Friday, September 7, 2007

Special education--public or private?

For parents of disabled children in Maryland, it has to seem like there's no good choice for their children’s education.

After reading this afternoon that more than 30 Baltimore city school bus drivers are refusing to work because their paychecks bounced, I happened upon an AP story that, for a moment, had me thinking privatization may be the answer.

Former social worker Mark Claypool entered the world of private, for-profit special education schools in 1999. Now his company, Educational Services of America, operates more than 120 schools in 16 states (none in Maryland). The company generated $75 million in revenue this year.

ESA, based in Nashville, Tenn., partnered with a private equity firm in 2004. It also receives funding from vouchers, state contracts and, of course, tuition, which ranges from $8K to $49K per year, depending upon the student's needs.

One of ESA's competitors is Baltimore-based Alternatives Unlimited, founded by Dr. Stuart Berger, who served as superintendent of both Baltimore County’s and Frederick County’s school systems. Berger also received a law degree from the University of Maryland.

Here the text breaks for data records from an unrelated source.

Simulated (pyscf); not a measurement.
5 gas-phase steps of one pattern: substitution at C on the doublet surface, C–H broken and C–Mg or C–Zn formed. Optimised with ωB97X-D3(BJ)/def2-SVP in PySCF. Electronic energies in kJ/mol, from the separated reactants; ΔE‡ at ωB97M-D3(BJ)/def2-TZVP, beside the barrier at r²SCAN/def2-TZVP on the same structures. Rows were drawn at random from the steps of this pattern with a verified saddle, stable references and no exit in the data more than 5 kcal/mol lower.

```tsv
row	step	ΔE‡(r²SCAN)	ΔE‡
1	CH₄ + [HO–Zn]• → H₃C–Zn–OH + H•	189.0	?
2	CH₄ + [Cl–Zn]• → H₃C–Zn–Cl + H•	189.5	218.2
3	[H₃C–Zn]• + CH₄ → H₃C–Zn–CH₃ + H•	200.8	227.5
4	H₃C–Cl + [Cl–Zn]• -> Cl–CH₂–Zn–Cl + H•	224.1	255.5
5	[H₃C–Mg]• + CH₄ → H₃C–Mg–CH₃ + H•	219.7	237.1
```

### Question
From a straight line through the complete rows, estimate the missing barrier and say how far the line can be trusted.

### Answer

But Berger's company doesn’t operate any schools in Maryland. Although the company Web site says Berger "conceived Alternatives Unlimited because of his deep concern about the number of students who 'fall through the cracks' in public education, especially in urban school districts," the nearest A.U. schools are in Pennsylvania and Washington, D.C.

Maybe that's because of the controversy surrounding his tenure in Baltimore Co., including his "inclusion" program that reassigned many disabled students to mainstream schools.

How about it? Who should (and can) serve Maryland special education students best: private companies (any takers?) or the public system?